This is what the NYT told readers in an article that reported Secretary Clinton wants to embrace her husband's economic record as president. While the last four years of the Clinton presidency did have low unemployment and rising real wages for workers at the middle and bottom of the income distribution, these gains were driven by the demand generated by the stock bubble.
The bubble led to a surge of investment in high tech, as start-ups were using the money they could raise from issuing stock to finance their investment. (Generally companies first issue stock to allow the founders to cash out some of their profits.) The stock wealth generated by the bubble also led to a consumption boom as savings rate fell to what were at the time record lows.
While the bubble did produce a period of prosperity, its collapse was both inevitable and predictable. While the recession resulting from the crash is usually thought to have been short and mild, it actually led to what was at the time the longest period without job growth since the Great Depression. The economy did not gain back the jobs lost in the recession until January of 2005. At the time, the economy was being propelled by the housing bubble.
Clintonomics set the economy on this path of bubble driven growth through its engineering of the bailout from the East Asian financial crisis. The result of the bailout was a huge run-up in the dollar against other currencies. Developing countries, which had been borrowing capital, switched to become huge lenders of capital as they tried to accumulate all the reserves they could to protect themselves from facing a similar situation as the East Asian countries.

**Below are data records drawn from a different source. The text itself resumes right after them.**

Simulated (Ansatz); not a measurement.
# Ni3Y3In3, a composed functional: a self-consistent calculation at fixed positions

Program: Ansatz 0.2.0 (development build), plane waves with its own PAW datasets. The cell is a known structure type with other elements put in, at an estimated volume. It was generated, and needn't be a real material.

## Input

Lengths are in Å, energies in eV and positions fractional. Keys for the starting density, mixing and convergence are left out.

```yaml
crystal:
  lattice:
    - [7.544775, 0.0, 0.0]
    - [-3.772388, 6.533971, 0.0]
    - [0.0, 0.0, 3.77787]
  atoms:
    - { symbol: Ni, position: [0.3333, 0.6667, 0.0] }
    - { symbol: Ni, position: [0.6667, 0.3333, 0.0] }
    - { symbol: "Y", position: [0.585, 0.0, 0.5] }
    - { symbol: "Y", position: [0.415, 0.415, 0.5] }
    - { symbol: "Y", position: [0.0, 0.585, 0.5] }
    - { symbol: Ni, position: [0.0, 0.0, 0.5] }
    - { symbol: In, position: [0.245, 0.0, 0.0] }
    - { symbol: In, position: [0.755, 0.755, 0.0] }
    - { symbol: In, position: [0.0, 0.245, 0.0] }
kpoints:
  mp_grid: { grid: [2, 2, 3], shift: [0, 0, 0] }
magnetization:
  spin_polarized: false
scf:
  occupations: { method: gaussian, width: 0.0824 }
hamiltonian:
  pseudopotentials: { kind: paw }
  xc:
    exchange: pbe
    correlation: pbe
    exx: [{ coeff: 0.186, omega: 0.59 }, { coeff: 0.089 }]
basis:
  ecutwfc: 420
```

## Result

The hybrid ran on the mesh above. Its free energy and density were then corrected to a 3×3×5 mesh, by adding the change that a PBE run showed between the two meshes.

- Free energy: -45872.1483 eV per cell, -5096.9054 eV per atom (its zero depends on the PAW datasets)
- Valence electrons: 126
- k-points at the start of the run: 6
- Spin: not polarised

The direct result of the run-up in the dollar was an explosion in size of the U.S. trade deficit, as the over-valued dollar made U.S. produced goods and services less competitive in the world economy. The trade deficit has led to a huge gap in demand (now around $500 billion annually) which can be filled only by large budget deficits or bubble-driven growth.
It is striking that Secretary Clinton would embrace policies that have led to so much pain for large segments of the American public. This could hurt her prospects in getting the nomination or winning the general election.